News24

CAR opposition backs poll date

2010-08-02 18:07

Bangui - The leaders of two opposition parties in the Central African Republic (CAR) on Monday expressed support for President Francois Bozize's decision to hold general elections on January 23.

The Centrafrican Democratic Rally (RDC) founded by the late president Andre Kolingba "judges that the new date for elections set by presidential decree is reasonable," its deputy secretary-general Honore Nzessiwe told AFP.

"It (the RDC) believes that this delay will suffice for our country to organise elections and turn the page on transitory republican institutions," he added.

The RDC early this year pulled out of an opposition coalition, the Union of Active Forces of the Nation (UFVN), arguing that the movement was adopting a joint strategy to back former prime minister Martin Ziguele.

Former defence minister-turned-rebel Jean-Jacques Demafouth, who is now the deputy head of a national disarmament programme in the unstable country, told AFP that "the new date of the elections suits us."

"In five months, we can make progress in the disarmament, demobilisation and reinsertion (DDR) programme for ex-combatants," he added, stating that in the west of the country, people now travel freely in the Ouham and Ouham Pende districts, and "we are convinced that this programme will be carried out without difficulties in other zones (...), notably the northeast."

Demafouth is one of the candidates who will be challenging Bozize at the polls. The head of state took power in a 2003 coup when he ousted Ange-Felix Patasse. Bozize was then elected for a five-year term in 2005.

When the Independent Electoral Commission (CEI) postponed planned elections this year for a second time, the presidential and parliamentary mandates were extended by a constitutional law.

The CEI cited instability and insecurity as reasons for postponing the polls, but eventually came up with the date of October 24, which was rejected by Bozize.

Demafouth on Monday urged the CEI to ensure that all candidates went into the election "on an equal footing" and that none were "blocked" or "banned from holding a rally where they want".

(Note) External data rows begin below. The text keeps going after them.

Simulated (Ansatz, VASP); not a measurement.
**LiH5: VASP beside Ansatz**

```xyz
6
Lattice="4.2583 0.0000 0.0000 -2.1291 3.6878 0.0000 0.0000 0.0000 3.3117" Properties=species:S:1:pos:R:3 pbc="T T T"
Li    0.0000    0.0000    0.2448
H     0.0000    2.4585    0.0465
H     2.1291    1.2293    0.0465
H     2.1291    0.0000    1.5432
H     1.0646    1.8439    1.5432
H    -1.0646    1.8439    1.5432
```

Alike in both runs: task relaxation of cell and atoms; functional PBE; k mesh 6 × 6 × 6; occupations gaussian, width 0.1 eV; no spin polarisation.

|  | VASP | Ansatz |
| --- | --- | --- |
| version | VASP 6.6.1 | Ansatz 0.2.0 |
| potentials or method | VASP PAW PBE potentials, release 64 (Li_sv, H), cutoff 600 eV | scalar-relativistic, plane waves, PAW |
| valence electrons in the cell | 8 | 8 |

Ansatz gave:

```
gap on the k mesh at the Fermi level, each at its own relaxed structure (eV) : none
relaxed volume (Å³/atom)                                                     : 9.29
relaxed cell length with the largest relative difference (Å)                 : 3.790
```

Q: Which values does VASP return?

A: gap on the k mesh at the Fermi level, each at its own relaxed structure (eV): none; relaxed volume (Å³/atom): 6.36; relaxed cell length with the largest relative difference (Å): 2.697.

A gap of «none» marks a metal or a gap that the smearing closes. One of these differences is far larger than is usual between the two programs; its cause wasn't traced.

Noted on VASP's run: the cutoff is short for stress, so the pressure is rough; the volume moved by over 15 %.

The postponement of the election had been recommended by the committee of financial sponsors of the poll, consisting of the UN, the EU, France and the US.

These powers have since 2008 lent their support to politicians and former rebels in the CAR who have been engaged in a process of peace-making and reconciliation.

The main rebel groups have signed up to the disarmament process, but unrest periodically erupts in the volatile north of the country.